Defining Some Terms: Providence, Risk, Faith, and Even Luck
Sometimes words inflate and when they do they lose meaning. Take love, a word that has come to mean just about anything, as in “love is love,” which isn’t even a passable tautology. Yet we all know what “love is love” means, it’s a gambit to emotionally manipulate us. After all, who could possibly be against love?
I’m not trying to manipulate you. I’m just trying to communicate. To do that in our day of verbal vagaries I will have to define some terms, not because I’m the final word on them, but just because I want to be understood.
The first is providence, a word that is out of favor just about everywhere except in a little corner called, Reformed Christianity. Providence is God’s form of government and it doesn’t leave any room for risk. That’s because risk-taking is one of those things that God just can’t do, like lying. Risk is only possible when you’re in the dark about something. And because God’s omniscient he can’t take risks. To put it in philosophical terms, there’s no distinction between ontology (what is so) and epistemology (what God knows). He’s always in the know, because what he knows is necessarily so.

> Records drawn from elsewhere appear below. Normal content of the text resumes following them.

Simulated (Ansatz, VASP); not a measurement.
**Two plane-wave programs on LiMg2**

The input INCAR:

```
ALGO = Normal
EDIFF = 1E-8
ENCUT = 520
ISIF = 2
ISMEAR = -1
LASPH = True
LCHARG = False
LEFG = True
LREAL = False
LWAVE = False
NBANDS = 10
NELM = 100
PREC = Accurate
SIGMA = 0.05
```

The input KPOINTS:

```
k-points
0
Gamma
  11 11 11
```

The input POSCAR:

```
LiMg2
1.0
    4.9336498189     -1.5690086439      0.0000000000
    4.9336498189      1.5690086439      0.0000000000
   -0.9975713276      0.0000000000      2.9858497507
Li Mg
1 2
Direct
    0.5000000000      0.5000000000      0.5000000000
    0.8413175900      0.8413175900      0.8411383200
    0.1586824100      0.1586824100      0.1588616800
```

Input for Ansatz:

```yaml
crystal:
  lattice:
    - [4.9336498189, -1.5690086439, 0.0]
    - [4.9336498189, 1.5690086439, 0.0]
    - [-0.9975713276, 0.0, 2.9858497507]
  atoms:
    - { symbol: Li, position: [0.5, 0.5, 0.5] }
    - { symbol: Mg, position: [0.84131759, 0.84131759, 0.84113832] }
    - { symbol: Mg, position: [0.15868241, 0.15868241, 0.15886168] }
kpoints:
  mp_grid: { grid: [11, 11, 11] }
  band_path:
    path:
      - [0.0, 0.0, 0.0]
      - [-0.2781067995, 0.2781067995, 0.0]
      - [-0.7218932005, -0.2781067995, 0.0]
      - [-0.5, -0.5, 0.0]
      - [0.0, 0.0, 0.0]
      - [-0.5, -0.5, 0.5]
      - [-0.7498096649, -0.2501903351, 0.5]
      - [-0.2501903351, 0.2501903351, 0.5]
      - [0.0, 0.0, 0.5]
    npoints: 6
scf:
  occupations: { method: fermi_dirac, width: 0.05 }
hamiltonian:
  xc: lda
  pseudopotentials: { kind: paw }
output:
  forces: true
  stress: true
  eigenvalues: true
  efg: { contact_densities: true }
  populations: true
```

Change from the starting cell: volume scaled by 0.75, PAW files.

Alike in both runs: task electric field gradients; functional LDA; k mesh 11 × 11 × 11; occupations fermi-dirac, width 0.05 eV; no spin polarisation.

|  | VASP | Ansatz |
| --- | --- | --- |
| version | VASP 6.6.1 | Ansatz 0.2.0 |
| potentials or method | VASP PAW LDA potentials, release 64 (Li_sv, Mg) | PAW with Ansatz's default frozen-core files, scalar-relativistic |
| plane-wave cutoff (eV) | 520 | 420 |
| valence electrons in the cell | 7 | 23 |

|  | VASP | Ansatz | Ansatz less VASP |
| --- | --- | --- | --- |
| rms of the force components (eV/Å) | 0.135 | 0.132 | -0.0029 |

Here's a homely illustration. Sometimes we imagine God piloting our little boats through dangerous waters, and while that’s a comforting thought, he also guides the waters, and the dangers. And sometimes in his providence bad things happen to good people, which isn’t very comforting. (But don’t lose heart—more on why not later.) Nothing exists without him. He’s never at a loss for information because he’s the source of everything.
This brings me to a term I’ve used without taking the trouble to define it in the earlier installments in this series: risk. Risk is inevitable for anyone who isn’t God. That’s because we can’t know everything. We’re always somewhat in the dark. The Apostle Paul made it clear that so long as we’re waiting for perfection we see things dimly, like in a fogged mirror. (1 Cor. 13:10-12)
As I noted in an earlier essay some people find this intolerable and freeze, aka “the paralysis of analysis.” But they’re only fooling themselves because failing to act is the act of not acting. We’re on Time’s conveyor belt and it stops for no man. That’s why, like it or not, inaction is just as consequential as action.
Obviously, this doesn’t mean that all choices are equal. It is possible to have sufficient information for a good choice. How much is sufficient? That’s where science ends and art begins.
Even so, we can be overconfident when it comes to what we know. The Apostle James gets at this when he said, “Come now, you who say, ‘Today or tomorrow we will go to such and such a town and spend a year there and make a profit—yet you do not know what tomorrow will bring.” (Jas. 4:13-14).
While that might lend itself to a kind of paralysis, for most of his letter James is trying to get his readers to do things, not just think things. He’s simply reminding us that God has the final say.
And so, by this circuitous path we arrive at the next term, faith.
Because we can’t know everything we’d like to know we have to take the risk of believing in something. Even materialists do that. They believe that matter and energy is all that there is. Then they extrapolate. The more modest among them know that this is an exercise of faith. This doesn’t mean faith can’t have a rational basis. Hebrews chapter 11 illustrates that biblical exemplars believed in a God they couldn’t see because there was no material explanation for the things they could see.
“Now faith is the assurance of things hoped for, the conviction of things not seen. …By faith we understand that the universe was created by the word of God, so that what is seen was not made out of things that are visible.” (Heb 11:1&3)
When it comes to the risks that we inevitably take those of us who believe in God have faith in more than our abilities, or the law of averages. We know that the God who made the world out of nothing is invisibly at work in all things, even our lives. And even though our judgment can be poor, we can’t really lose in the final analysis because God is at work for the good of all those who are called by his good purpose. (Rm 8:28)
Last of all, I come to a difficult and ambiguous word—luck. Can luck mean anything for those of us who believe in providentially ordered world?
I imagine that you’re somewhat surprised to hear that I think that it can, but in a highly qualified way. What I’m about to say could easily be misunderstood. And I wouldn’t mention it unless I thought a narrow understanding of luck was useful.
We’ve all witnessed “beginners’ luck.” Maybe a little girl is taken fishing, and to the delight and consternation of a family of devoted anglers, she’s the only one who catches anything. In fact, she catches a trophy fish. Shouldn’t this be attributed to providence? Of course, but she was also lucky. She had no knowledge of the craft; she was given a hook with some bait and she blindly put it in the water, Then, suddenly, there was a fish on the line. We can call this luck without impiety because we’re not talking about God’s providence, we’re talking about a little girl’s ignorance. Events like this can have the appearance of randomness. According to this definition I’ve been lucky many times.
But I won’t belabor the point. If my reasoning doesn’t appeal to you, don’t sweat it. Just don’t say I don’t believe in providence. God orders all things and I believe it.